In Greece, the cradle of Western Civilization is on the brink as mobs of nihilistic street thugs bring a democracy to the edge of chaos. In Africa, it is now Mugabe’s love in the time of Cholera. In Waziristan, spring time for Bin Laden will bloom again soon. And across the border in Tijuana and Ciudad Juarez, the narco cartels are opening the New Year by hanging human heads like so many disco balls between shots of Porfidio 100-percent blue agave Tequila and drags on the primo.

Indeed, the world as we knew it even last summer has ended with all the jarring suddenness of The Sopranos. But here in Los Angeles, come hell or global warming high waters, the show must go on. That’s just how we roll. Pompei style.

The party really gets started officially late into the art month, kicking off with a patron reception for the Los Angeles Art Show on January 21 at the Convention Center, an affair catered to those benefactors swinging in the $500 to $50,000 brackets. A gala is set for a little later in the opening evening, with admission at the door a cool $250. The show, which is expected to draw 50,000 people, is scheduled to run through Jan. 25. (Details at www.LAArtShow.com)

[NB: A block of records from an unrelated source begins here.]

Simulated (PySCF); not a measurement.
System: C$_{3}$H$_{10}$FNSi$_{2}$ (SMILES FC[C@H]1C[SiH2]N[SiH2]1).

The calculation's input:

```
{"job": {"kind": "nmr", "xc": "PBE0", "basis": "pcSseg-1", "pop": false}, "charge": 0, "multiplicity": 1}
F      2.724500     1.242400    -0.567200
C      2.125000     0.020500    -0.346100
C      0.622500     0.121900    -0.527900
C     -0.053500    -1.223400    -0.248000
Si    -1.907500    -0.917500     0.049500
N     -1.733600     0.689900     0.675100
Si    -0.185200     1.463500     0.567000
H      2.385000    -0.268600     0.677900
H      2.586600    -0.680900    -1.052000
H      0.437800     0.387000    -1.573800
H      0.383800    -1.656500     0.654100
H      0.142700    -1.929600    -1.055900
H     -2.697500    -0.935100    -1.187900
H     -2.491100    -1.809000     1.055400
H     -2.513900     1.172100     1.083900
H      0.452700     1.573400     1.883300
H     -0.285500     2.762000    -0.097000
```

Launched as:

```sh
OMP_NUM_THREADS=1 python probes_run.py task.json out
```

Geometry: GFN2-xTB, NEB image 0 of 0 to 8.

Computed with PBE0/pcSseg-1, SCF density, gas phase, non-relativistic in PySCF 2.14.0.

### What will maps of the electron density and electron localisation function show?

Like any decent marketing ploy to bring warm bodies and fat wallets into city hotels, eateries and whatever else passes as an entertainment attraction these days, LA’s Art Month features the perquisite stab at altruistic side shows, including this year’s Inner-City Arts Children Activities Room, which promises to “offer children the opportunity to communicate their feelings and ideas via the universal language of art.”

If any significant number of the Xbox-dimmed minds of the kids these days indeed manage to muster enough cognition to artistically express conceptualizations of their “feelings” and “ideas,” then the LA Art Show will be an absolute triumph; and the aristocrats who fund and attend it can raise their glasses to themselves, again.

But if there is a real story lurking in the background of any of this marketing scheme—besides the surreal Berlin Fuhrer bunker-like juxtaposition of high art appreciation amid an unfolding national catastrophe—it is the dirge that is wafting louder each day for MOCA, a downtown treasure now in the final stages of its death watch.

Perhaps a last-minute injection of some serious cash by a philanthropist may yet pull one of the nation’s preeminent contemporary art museums off the terminally ill list. But even if that happens, one has to wonder if another lease on life will turn its fortunes around, or merely temporarily spare the city a loss that’s coming either way.

And maybe that’s the question Los Angeles Art Month really raises, however inadvertently. Does this city have enough patrons at all educational, income and cultural sophistication levels to really sustain the depth and breadth of a civic art world on par with Paris or New York?

An honest appraisal may conclude that significant art appreciation by the masses in Los Angeles seems to have gone the way of the sweeping urban murals that for decades had brightened the tangled, hardened arteries of the 101, 110 and 10 Freeways downtown; but in recent years have rotted away amid the onslaught of mindless vandalism in the vacuum of civic indifference.

Apparently no one in City Hall thought saving those murals would bring in a buck. And the people didn’t seem to mind.

Maybe that should tell us all something.